Patralekha Bhattacharya |
Deduping duplicate transactions is an important step when building a predictive model and models that are built to create credit risk scorecards in the commercial lending industry are no exception. What is specific to this industry, however, is that many duplicate transactions occur because the borrower splits the loan amount into multiple parts and asks for the loan on a piecemeal basis in order to increase the chances of loan approval. These individual loans appear in the dataset as separate records, even though they are actually part of the same transaction and only one of them should be kept. Therefore, the method of deletion of duplicates may be different from that in other industries. Since borrowers care more about paying off their larger loans on time than the smaller ones, we prefer to keep the transaction with the largest transaction amount when removing duplicates.

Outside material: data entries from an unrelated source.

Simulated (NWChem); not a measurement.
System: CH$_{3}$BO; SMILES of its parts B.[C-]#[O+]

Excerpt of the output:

A commonly used method is to only remove the duplicates that appear within the same calendar quarter. This method is very easy, and one can use a simple sort to only keep the transactions with the highest transaction amount. However, the drawback of this method is that transactions that may have taken place just one day apart (e.g.: March 31st and April 1st) will not be candidates for deduping as they do not belong to the same calendar quarter.
In this paper we present a different method of deleting duplicate observations when they are within 90 days apart. Since the time-range we consider depends on the date of each transaction, this method is more complex and may need multiple iterations. However, if done correctly, this method will be more accurate and will remove more duplicate transactions correctly than the above calendar quarter deduping method. |